Anna Pulley, @annapulley
RedEye's sex columnist
10:33 AM CDT, May 15, 2013
I'm wondering when is the best time, and how, to tell a prospective dating person that you are in a polyamorous relationship. Obviously before any physicality, but in a more granular sense, when? Call, text, first date?--Poly Wanna Answer
When it comes to potentially delicate subject matters, I’ve found it’s really best to say it with a cake. Or, if cake’s not their thing, then a really large cookie, the kind that come in those delightful mall boutiques next to Orange Julius. Nothing says romance like “My penis likes you, just not exclusively!” in sugary blue piping.
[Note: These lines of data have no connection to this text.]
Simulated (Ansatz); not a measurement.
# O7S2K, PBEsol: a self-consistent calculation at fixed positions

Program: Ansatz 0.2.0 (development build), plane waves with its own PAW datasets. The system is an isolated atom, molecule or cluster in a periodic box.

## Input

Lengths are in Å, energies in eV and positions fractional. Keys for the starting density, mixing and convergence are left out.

There’s a delicate balance when you’re first dating someone of what to disclose and what not to. You want to be honest and upfront, but you also want to respect the “getting to know you” process, which can be upset by Big Conversations too early. There’s no need to get confessional right out the gate. “Hi, I’m Bob. I have two kids, three speeding tickets, and I’ve had this weird mole on my back since the late ’80s.”
I’m a big fan of letting squishy topics come up organically, which they inevitably do when there’s a budding mutual attraction. Dropping a bomb on someone out of context tends to come off like a guilty confession, or something you’re ashamed of. If you’re talking about what school you went to and your date blurts out, “I collect miniature ceramic replicas of Corgis!” That probably won’t be received as well as if it came up naturally.
“So, are you dating anyone?” is a common question, and a perfect opportunity to let your prospective date know that you are dating other people, and not monogamously. If they want to know more, or have specific questions about it, then tell them. Don’t lie or evade the question if it comes up, since that will only serve to bite you in the ass later (and not in the way you are hoping).
I don’t think you’re obligated to come out as poly before anything physical happens, unless there’s been some kind of relationship talk, or if the person is under the assumption that you only have thighs for her. If the date in question seems more conservative or traditional, I’d disclose your poly status sooner than later. But if it’s more of a casual encounter, there’s no need to bog down your date with a treatise on the hierarchy of your relationship structure and long-term compatibility.
Enjoy the flirtation and the learning process. You’re a person after all, with varied interests and desires. Being poly is just one part of you, and it doesn’t have to be the No. 1 Most Important Part Ever. Trust your judgment and you’ll be golden, as golden as the meticulously sculpted fur in my ceramic Corgi collection. Woof.